This post is inspired by a couple of recent occurrences. Firstly, by the novel Six Pounds Eight Ounces, written by Rhian Elizabeth. In the first chapter, her character Hannah King details her first youthful forays into writing, and the teacher, then, who doesn’t believe the work is really by the girl. Which sounds familiar to many (now-writers) I am sure… Secondly, myself and poet Johnny Giles recently ran our first creative writing group for the really quite brilliant Recovery Cymru at their centre in Cardiff. The topic we wrote about, given by Johnny, was ‘the moment I knew’. While some of those attending chose to write about recovery, others, such as myself, did not. Here is the piece that I actually wrote….

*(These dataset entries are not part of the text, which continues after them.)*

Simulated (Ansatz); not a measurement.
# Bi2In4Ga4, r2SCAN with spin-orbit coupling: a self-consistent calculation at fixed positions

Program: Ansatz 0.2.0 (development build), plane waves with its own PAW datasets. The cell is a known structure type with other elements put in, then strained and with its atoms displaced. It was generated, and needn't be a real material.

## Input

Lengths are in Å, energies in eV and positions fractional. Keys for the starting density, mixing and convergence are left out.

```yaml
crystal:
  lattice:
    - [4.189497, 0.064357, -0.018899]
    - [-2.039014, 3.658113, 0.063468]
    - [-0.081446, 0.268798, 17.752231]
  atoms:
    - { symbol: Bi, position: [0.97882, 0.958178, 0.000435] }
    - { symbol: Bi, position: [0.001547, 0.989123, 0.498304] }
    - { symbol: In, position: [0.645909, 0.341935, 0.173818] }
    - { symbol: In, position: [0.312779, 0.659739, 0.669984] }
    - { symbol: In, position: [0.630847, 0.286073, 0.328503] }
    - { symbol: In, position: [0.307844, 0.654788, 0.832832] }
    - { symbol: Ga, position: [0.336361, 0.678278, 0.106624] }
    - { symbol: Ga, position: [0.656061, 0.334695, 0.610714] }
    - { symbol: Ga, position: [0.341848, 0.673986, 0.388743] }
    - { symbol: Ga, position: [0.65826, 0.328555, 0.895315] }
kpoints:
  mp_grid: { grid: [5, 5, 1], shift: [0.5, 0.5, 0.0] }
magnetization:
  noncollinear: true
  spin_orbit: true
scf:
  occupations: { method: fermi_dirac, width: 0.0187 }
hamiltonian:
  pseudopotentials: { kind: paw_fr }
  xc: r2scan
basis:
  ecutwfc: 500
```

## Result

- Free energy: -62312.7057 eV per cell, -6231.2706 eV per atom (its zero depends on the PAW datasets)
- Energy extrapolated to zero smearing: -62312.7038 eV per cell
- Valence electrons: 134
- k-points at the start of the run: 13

I was thirteen years old, and it was prize-giving day. The stained glass windows of my prestigious all girls’ high school made the hall seem greater than it was, at the time. Since then, I have been back, and things inevitably seem less grand, so much smaller, than I had thought. But, at the time, the hall was like a church to me. Paintings of scenes from Shakespeare lined the walls, and the teachers, like a murder of crows in their long black gowns, were perched in rows on the stage ahead of us.
I felt hot and sweaty, my grey uniform itching me. My thighs were stuck together as I sat cross-legged on the floor. But I was excited. I had come top of the year in English Language i.e. creative writing, and top of my class in English Literature. I had achieved an almost impossible 90%. I knew that, this year, I was going to be awarded the prize for English. I was ready to leap up and clamber onto the stage where the crows would welcome me in and my fellow school mates would applaud all my hard work and, it seemed, tiny titch of talent.
We came to the English Prize. Miss Turner explained that the award – a bit of metal glued onto a piece of wood – was for the girl in our year who had made the most progress in English. I knew that this was me. The year previous to this, I had been floundering around, thinking I might be an artist when I grew up, but now I knew I was going to be a writer. And, I was good at it, my exam results and consistent As in my homework proved that. I got ready to jump up, thighs un-sticking with a squelch, toes flexing themselves in readiness.
And then it came:
“Gemma Davies is this year’s winner.”
My heart actually broke inside my chest. I could feel it weeping, a wound; or an internal eye shedding tears. Gemma Davies had NOT got the highest marks this year! I had. But, Gemma Davies had won nearly every other prize… I could hardly believe it. But, in that brief moment I realised that Gemma, lovely Gemma, lovely middle-class Gemma, was the face that fitted this kind of occasion, even though, technically, she wasn’t the one supposed to be up there. I saw her saunter onto the stage to collect her prize. Her long blonde hair flowed gracefully out behind her like a queen’s cloak.
My short, dark, badly-cut bob was never going to win over that. I was chubby, and sweaty, and nervous, and shy. My Cardiff accent still spoked my sentences; my shoes were not as shiny as the other girls’. I knew I couldn’t compete. My heart was melting into pieces inside me. But then an anger burned up from my stomach, and turned those tears into bullets. I wanted to murder that murder of crows. I wanted to drag Gemma Davies by her My Little Pony pony tail and throw her off the stage. I hated that girl, and I hated the teachers, and I hated the world, and it just wasn’t fair.
And that was the moment, age 13, that I knew, that I was never going to fit in with these people. And that was the moment when, in one swift second, I not only saw red but became red, and that chubby teenage me turned into an indignant, sullen, anger-fuelled Socialist.